In June, Ahmed said the government would hike the rate of value-added tax to 7.5% from current from 5% to bolster non-oil earnings, which at between 3% and 4% of GDP is among the lowest levels in the world.
“It seems she is making it into the inner caucus of the president. For a position as important as finance, that can only be a good thing because it means she will have the listening ears of the president in terms of reform agenda,”said Omotola Abimbola, macro and fixed income analyst at Chapel Hill Denham in Lagos.
“But everything depends on the will of the president,” he added.
Now in his second term, Buhari, a former military ruler in the 1980s, has come under pressure for not moving fast to jump-start an economy still reeling from a 2016 contraction that left millions unemployed in the continent’s most populous country. The economy is expected to grow just above 2% in 2019.
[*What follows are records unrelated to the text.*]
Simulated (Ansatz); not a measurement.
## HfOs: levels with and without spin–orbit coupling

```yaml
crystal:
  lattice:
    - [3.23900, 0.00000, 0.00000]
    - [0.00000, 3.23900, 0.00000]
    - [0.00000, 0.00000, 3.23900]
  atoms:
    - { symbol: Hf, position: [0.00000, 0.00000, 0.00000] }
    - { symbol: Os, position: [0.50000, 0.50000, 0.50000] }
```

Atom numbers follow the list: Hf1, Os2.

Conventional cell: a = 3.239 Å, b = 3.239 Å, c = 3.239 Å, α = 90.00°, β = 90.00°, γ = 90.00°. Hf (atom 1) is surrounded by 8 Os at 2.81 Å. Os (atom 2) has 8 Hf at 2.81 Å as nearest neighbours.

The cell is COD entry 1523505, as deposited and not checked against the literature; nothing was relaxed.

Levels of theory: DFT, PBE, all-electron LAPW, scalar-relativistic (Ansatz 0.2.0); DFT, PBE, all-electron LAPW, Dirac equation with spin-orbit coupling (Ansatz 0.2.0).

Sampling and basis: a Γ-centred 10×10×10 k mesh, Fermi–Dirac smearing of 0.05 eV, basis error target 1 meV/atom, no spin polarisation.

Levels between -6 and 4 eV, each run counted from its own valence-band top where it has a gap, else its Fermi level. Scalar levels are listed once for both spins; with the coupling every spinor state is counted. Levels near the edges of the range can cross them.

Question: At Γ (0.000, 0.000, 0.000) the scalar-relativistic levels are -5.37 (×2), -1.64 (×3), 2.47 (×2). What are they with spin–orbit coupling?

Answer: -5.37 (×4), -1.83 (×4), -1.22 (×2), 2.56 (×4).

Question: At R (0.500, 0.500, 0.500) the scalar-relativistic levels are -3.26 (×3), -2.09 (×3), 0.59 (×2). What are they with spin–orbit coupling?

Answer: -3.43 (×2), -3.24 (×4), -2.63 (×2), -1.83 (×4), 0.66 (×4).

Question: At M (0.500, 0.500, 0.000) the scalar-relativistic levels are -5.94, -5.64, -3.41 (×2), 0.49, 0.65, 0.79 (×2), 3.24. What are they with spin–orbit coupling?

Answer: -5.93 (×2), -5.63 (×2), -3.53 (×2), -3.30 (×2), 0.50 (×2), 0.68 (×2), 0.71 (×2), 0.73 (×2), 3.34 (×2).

Declining government earnings has hampered efforts to reduce poverty in Nigeria, which has the the world’s highest number of people living in extreme poverty, according to the Brookings Institution.
More pathetic is the recent judgment obtained by a British company (P&D) to seize about $9 billion of the country’s assets (reserves) which may further compound the precarious financial position of the country in terms of its ability to meet due foreign exchange obligations. It is feared that the seizure of that hefty amount will also put the naira under pressure in the event of rising forex demand from end users.
As she resumes at the ministry, the critical and urgent tasks begging for immediate attention include widening the revenue base of the country, effective debt management/containing strategy and producing fiscal measures that can spur growth, development and boost employment.
Because of the drying revenue sources of the government, the country has been operating a deficit budget in the last four years, borrowing heavily to finance the budget. This is because oil revenue is in decline because of declining oil prices in the global market, a commodity that earns the country about 80 percent of its revenue.
The difficult operating environment in the country has also led to the folding up of some companies which hitherto were paying tax to the government. This has made the work of inland and coastal revenue agencies difficult. Two weeks ago, the Presidency queried the chairman of the Federal Inland Revenue Service (FIRS) Babatunde Fowler over the declining revenue profile of the country in the last four years, fearing this may trigger a fiscal crisis..
Nigeria recorded a revenue shortfall of N2.22 trillion (January 2015 and December 2018), mostly from some of its revenue generating agencies who under remitted their collections to the consolidated revenue fund. NEITI last week disclosed that the NNPC failed to remit N77.92 billion, being under-remittance by the corporation to the Federation Account from domestic crude oil allocation in 2017. Other regulatory agencies like the NCC, cbn, ndic, sec, CAC, ETEC are also guilty of under remittance of revenues.
Between the 2015 and 2018 fiscal periods, the revenue target set by the government for these agencies could not be achieved. The cumulative revenue target for the four-year period was estimated at N3.64 trillion.However, during the period the cumulative actual amount generated by these agencies was just N1.42 trillion, resulting in a shortfall of N2.22 trillion.
Another critical task that the minister must address is the issue of Nigeria’s rising debt stock now put at N24 trillion. This government has borrowed so much in its life time that if it continues the borrowing spree this second term, Nigeria’s ability to pay back these loans may be significantly undermined as revenue sources are thinning out.
More importantly, during her first term in office, there was little or no input to the country’s growth enhancing programmes and economic recovery measures from her ministry as the task of making the economy to work again was out sourced to the Central Bank of Nigeria which embraced development activism in addition to its core mandate of monetary policy management.
This is the time for the ministry of finance to be involved in accelerating the process of economic growth by being an active participant rather than a spectator in the task of revamping the economy.